Endowments went famously negative too - here's a picture.
These consistent tuition increases are a big reason why the public is not sympathetic to cries of poverty coming from public universities, who have been raising their fees like mad as well. Tuition hikes been so much higher than inflation for so long -- up 440% in the past 25 years while the CPI was up about 110% -- that people are talking about a "higher education bubble": "Consumers who have questioned whether it is worth spending $1,000 a square foot for a home are now asking whether it is worth spending $1,000 a week to send their kids to college." Good question.
My only disagreement with this is that a bubble is something that hasn't popped yet. For higher ed, that bubble did pop - though private tuition pricers don't seem to have grasped this fact, while public universities are still forced to use tuition increases to replace state funding cuts.
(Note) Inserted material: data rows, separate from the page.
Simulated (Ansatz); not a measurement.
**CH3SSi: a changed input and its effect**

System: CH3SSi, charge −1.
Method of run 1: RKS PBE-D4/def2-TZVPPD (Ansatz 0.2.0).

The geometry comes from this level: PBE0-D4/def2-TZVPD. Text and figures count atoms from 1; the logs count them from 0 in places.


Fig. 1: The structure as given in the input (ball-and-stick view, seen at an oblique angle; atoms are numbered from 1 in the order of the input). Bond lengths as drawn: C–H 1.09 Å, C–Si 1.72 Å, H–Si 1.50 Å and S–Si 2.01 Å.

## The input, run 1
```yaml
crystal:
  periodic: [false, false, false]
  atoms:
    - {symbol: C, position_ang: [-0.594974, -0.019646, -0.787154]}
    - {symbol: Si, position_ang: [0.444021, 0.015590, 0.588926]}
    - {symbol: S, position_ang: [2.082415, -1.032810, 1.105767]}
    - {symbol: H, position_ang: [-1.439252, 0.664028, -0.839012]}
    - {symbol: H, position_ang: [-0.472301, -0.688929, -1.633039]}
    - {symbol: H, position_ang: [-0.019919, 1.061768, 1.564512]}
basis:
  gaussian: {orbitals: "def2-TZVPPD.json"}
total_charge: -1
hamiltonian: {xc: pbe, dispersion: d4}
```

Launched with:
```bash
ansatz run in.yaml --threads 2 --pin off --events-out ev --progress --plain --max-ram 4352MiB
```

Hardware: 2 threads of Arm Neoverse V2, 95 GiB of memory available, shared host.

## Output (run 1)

That doesn't work either. Tuition increases aren't showing up in the classroom. Remember the Delta Project study that concluded, in IHE's summary,
There’s not much evidence to suggest that students at public universities are getting more for paying more. Between 2002 and 2006, average tuition at public research universities increased by nearly 27 percent or $1,419, but the spending on each student only went up by 1 percent, or $149.It takes special genius for higher ed to have gotten here: its product is more popular than ever - unlike, say, GMs - it constantly charges its customers more, and yet per dollar it is delivering less.